Skip to content

trondhindenes/flansible

Folders and files

NameName
Last commit message
Last commit date

Latest commit

 
 
 
 
 
 
 
 
 
 
 
 
 

Repository files navigation

#Flansible

A super-simple rest api for Ansible


Flansible is a very simple rest api for executing Ansible ad-hoc-commands and playbooks. It it not a replacement for Ansible Tower.

Flansible is written in Flask, and uses celery for async task execution and optionally flower for real-time monitoring of celery.

Required python packages with tested versions (newer version should be fine):

ansible==2.1.0.0
celery==3.1.23
Flask==0.10.1
Flask-HTTPAuth==3.1.2
Flask-RESTful==0.3.5
flask-restful-swagger==0.19
flower==0.9.1
redis==2.10.5

Other things:

Celery requires a datastore, either Redis or RabbitMQ.

Configuration

The config.ini file should be pretty self-explanatory. It's probably a good idea to remove lines 5-10 in app.py, as that's only a debug definition which probably won't make sense to you.

If you want to run the flask webserver on port 80 like I'm doing without running as root, you need to allow python to use priveliged ports:

sudo setcap 'cap_net_bind_service=+ep' /usr/bin/python2.7

Setup

Setup tested on Ubuntu 14.04

from the Flansible/Flansible directory (where the .py files live), run the following (either using screen or in separate terminals):

celery worker -A app.celery --loglevel=info (this starts the celery worker which will actually execute the things)

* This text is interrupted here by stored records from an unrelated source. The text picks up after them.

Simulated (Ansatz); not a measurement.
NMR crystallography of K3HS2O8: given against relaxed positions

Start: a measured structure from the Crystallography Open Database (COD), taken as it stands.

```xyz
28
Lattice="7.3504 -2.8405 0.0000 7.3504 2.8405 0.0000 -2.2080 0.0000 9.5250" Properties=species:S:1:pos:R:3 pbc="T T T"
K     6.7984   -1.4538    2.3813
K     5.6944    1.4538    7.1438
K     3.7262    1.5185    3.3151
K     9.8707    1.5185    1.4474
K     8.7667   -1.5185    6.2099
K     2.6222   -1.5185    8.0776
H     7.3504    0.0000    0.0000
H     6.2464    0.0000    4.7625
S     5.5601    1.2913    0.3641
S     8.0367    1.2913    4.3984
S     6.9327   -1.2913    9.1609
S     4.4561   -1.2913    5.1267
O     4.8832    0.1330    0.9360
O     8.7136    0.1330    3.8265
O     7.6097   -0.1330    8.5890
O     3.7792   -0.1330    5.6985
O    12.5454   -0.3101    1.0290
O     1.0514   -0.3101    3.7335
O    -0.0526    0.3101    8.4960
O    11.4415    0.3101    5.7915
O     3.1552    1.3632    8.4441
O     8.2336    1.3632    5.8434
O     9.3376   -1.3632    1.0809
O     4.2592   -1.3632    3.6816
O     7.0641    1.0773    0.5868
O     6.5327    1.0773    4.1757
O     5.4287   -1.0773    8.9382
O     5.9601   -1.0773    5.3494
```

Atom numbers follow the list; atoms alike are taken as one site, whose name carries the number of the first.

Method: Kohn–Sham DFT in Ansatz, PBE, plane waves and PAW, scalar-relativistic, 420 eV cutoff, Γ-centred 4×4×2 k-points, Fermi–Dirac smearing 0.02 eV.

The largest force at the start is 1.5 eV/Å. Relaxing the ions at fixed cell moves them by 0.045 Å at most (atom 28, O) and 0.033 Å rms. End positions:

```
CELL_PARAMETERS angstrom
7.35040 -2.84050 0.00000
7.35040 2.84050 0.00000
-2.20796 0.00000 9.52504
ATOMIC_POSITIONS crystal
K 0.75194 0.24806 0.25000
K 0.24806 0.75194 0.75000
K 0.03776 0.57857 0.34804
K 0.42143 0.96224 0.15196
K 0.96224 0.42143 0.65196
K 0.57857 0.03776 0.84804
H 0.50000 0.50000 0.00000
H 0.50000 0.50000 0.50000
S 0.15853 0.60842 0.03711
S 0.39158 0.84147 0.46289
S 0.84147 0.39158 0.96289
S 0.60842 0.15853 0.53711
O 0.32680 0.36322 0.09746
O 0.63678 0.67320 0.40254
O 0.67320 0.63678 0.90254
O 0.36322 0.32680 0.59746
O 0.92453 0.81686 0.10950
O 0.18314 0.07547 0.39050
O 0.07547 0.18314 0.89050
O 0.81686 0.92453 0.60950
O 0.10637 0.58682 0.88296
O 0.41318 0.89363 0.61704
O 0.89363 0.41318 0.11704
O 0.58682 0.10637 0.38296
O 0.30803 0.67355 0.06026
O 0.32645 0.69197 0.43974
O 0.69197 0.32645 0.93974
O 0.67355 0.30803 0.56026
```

python app.py (this starts the actual webserver. You're free to replace the built-in flask server with something else)

OPTIONAL: flower --broker=redis://localhost:6379/0 (this starts the flower web gui, which gives provides information for running tasks. Replace the value of --broker with your own connection string for the redis/rabbitmq data store). Flower will be available on http://<hostname>:5555.

Usage: General

Flansible comes with swagger documentation, which can be reached at http://<hostname>/api/spec.html, with the json spec located at http://<hostname>/api/spec. This should be your first stop for getting to know the expected json payload when interacting with the api.

Usage: Role-based access

Flansible uses basic auth, with username/password configurable in the rbac.json file (default: admin/admin)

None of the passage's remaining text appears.